I got 13.1 installed on my 1st computer. It took reloading the file on the flash drive using a special program to properly write the iso image. To see the details see the thread ‘Stuck in Grub rescue - Help’. Now, I need to install it on a notebook computer. I am trying to use the same flash drive. I have double checked that the flash drive will boot first. And then it boots to the 2nd screen of the install process where you select ‘Installation’. I am unable to make any selection. The process seems to be hung. Any suggestions on how to get this to install?
I am installing 32-bit. I don’t know about UEFI. What is UEFI? I just know that they are both HP Pavilion computers. With one being a desktop and the other being a notebook.
This is an older notebook. It’s BIOS is KE.M1.45 by Phoenix Technologies. There is no floppy setting in the bios and I don’t believe the computer is wireless. Any way I have always had to plug it into a router to access the internet. To double check that it was not the flash drive, I made a new one. It still hangs at the same point. Because of the age of the notebook, it’s processor (Intel Celeron 1.6GHz x86 Family 15 Model 2 Stepping 7), and lack of Ram (1 GB), I chose to install the 32 bit system.

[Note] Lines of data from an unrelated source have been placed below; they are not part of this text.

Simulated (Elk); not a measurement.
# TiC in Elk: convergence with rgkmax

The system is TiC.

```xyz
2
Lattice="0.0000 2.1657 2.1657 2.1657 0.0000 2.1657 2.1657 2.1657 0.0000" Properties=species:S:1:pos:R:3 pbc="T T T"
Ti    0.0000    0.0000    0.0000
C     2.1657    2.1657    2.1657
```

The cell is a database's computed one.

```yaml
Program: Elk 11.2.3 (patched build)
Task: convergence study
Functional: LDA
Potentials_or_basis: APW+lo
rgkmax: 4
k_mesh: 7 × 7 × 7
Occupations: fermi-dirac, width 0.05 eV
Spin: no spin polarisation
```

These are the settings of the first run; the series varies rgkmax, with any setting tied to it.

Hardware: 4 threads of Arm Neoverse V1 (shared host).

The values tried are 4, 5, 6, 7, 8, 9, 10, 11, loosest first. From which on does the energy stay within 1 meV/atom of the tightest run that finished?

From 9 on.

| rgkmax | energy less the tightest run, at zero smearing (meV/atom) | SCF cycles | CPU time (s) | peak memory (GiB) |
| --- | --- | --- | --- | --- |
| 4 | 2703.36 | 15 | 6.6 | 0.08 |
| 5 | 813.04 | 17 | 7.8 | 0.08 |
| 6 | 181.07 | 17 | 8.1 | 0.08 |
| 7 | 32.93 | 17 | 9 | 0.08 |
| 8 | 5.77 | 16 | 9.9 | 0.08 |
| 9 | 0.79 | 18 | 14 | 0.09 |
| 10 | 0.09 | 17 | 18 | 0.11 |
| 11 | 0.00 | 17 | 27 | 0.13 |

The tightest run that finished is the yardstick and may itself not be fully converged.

Any other suggestions as to what I could try? I am all ears!!
> x86 Family 15 Model 2 Stepping 7), and lack of Ram (1 GB), I chose to
> install the 32 bit system.
Are you using the live gnome/KDE image? Try the full DVD instead, needs
less memory.
Or, if memory is the problem, the alternative is using another Linux
live (I suggest puppy) to create at least a swap partition in the hard
disk. Then boot again the openSUSE install media, and after booting but
before doing anything else, switch to a text console and activate that
swap partition.
I had to do that on an old laptop of mine, with 500 MiB RAM.
1 GB should be sufficient. I installed it with less and without swap (768 MB) in VMs successfully more than once.
Could you describe the problem in more detail maybe?
F.e. how does it hang, can you still move the mouse, what screen do you mean exactly?
Maybe post a picture.
PS: as I still think it might be related to a missing floppy drive (the notebook doesn’t have one, right?), try to type “brokenmodules=floppy” at the boot menu, where it allows you to select “Boot from Harddisk” or “Installation”.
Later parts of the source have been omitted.